U.K. stocks fell for the first time in seven days as Tate & Lyle Plc and Rolls-Royce Holdings Plc published disappointing forecasts, while data showed U.S. retail sales declined in January and jobless-benefit claims increased.
Tate & Lyle tumbled the most in more than six years after the maker of Splenda sweetener predicted that sucralose prices will fall in 2015. Rolls-Royce sank the most since August 2000 after saying revenue won’t grow this year for the first time in a decade. Imperial Tobacco Group Plc gained 5.7 percent after reiterating its full-year earnings and dividend targets.
The FTSE 100 Index lost 15.61 points, or 0.2 percent, to 6,659.42 at the close in London, after earlier falling as much as 1 percent. The benchmark gauge rallied 3.5 percent in the six days through yesterday, as comments by Federal Reserve Chair Janet Yellen fueled optimism the U.S. economy can withstand reduced monthly bond purchases. The broader FTSE All-Share Index also declined 0.2 percent today, while Ireland’s ISEQ Index retreated 0.2 percent.

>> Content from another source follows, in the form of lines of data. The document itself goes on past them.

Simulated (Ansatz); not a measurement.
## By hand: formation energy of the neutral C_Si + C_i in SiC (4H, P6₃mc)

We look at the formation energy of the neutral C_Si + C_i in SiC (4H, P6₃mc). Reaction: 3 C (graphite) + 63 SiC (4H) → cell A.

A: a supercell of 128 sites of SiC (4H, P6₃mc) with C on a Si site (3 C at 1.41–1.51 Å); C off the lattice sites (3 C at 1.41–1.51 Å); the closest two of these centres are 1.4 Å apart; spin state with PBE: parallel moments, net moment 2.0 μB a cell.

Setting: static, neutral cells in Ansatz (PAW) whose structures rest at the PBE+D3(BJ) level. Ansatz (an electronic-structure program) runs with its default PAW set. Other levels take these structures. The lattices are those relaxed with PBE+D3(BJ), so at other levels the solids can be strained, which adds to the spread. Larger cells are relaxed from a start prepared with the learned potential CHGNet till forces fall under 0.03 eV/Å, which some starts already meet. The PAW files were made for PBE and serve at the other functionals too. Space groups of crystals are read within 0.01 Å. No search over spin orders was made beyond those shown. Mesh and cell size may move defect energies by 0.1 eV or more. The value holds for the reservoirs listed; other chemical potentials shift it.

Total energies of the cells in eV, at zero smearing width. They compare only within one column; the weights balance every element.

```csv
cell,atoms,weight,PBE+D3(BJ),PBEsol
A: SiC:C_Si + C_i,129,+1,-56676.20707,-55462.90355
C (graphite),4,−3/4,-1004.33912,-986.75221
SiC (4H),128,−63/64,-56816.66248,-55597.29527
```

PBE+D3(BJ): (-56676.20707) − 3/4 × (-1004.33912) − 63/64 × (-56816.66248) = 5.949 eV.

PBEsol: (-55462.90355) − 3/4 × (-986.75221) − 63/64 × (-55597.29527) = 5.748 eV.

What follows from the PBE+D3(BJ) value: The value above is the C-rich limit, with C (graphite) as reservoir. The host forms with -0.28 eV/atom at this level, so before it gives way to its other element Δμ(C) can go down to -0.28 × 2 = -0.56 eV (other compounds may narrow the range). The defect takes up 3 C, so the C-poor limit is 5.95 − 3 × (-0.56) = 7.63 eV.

“Investors are watching earnings very closely, more so this time than in previous quarters because we’ve had several quarters of expansion,” David Wartenweiler, chief investment officer at Habib Bank AG, said by telephone from Zurich. “Now the question is: Can we maintain the momentum?”
The number of shares changing hands in FTSE 100-listed companies was 55 percent higher than the 30-day average, according to data compiled by Bloomberg.
In the U.S., a Commerce Department report showed retail sales fell 0.4 percent in January after a revised 0.1 percent drop the prior month. The median forecast of 86 economists surveyed by Bloomberg called for no change.
Jobless claims in the world’s largest economy increased by 8,000 to 339,000 in the week ended Feb. 8 from 331,000 in the prior period, according to data from the Labor Department. The median forecast of 52 economists surveyed by Bloomberg called for a decrease to 330,000.
Tate & Lyle plunged 16 percent to 660 pence. The sugar producer predicted sucralose prices will fall 15 percent in its next financial year, which starts in April. The company said that a significant supply of unsold Chinese sucralose had made the market for the sweetener more competitive.
Tate & Lyle also estimated its full-year profit will now be similar to the previous 12 months. It had forecast in November “another year of profit growth.”
Rolls-Royce tumbled 14 percent to 1,045 pence. “We expect a pause in our revenue and profit growth, reflecting offsetting trends across the business,” Chief Executive Officer John Rishton said.
The London-based maker of aircraft engines reported pretax profit excluding hedging and some one-time items advanced to 1.76 billion pounds ($2.9 billion) last year, while sales rose 27 percent to 15.5 billion pounds.
Lloyds Banking Group Plc fell 2.7 percent to 81.32 pence. Britain’s biggest mortgage lender posted a net loss of 838 million pounds for 2013, compared with 1.47 billion pounds in 2012. That still missed the 519 million-pound median estimate of seven analysts surveyed by Bloomberg.
Aberdeen Asset Management Plc slipped 4.5 percent to 408.2 pence. Scotland’s largest money manager was cut to underperform, the equivalent of a sell rating, from hold at Jefferies Group LLC, which said the acquisition of Scottish Widows Investment Partnership won’t compensate for the slowdown in the company’s equity business. Jefferies also slashed its one-year price target by 19 percent to 350 pence.
Imperial Tobacco rose 5.7 percent to 2,351 pence, for its biggest advance in three years. The maker of Davidoff and Gauloises Blondes cigarettes said full-year earnings per share at constant exchange rates will show a modest increase, while the dividend will be raised at least 10 percent. Imperial also said underlying net tobacco revenue rose 1 percent in the first quarter to about 1.6 billion pounds.
Europe’s second-biggest tobacco company is considering an initial public offering of its European logistics unit this year, people familiar with the matter said. Imperial confirmed that it’s “reviewing its options” in relation to an IPO of the unit, adding in a statement that the outcome isn’t certain.
British American Tobacco Plc advanced 1.9 percent to 3,052 pence.
Amec Plc gained 1.1 percent to 1,080 pence. The second-biggest U.K. oil and gas engineer proposed increasing its dividend by 15 percent to 42 pence a share “as a mark of our continued confidence in the outlook and reflecting our strong cash generation.”
Asos Plc rose 4.5 percent to 6,562 pence. MSCI Inc. said it will add the U.K.’s largest Internet-only clothing retailer to its global gauge of developed shares after the close on Feb. 28.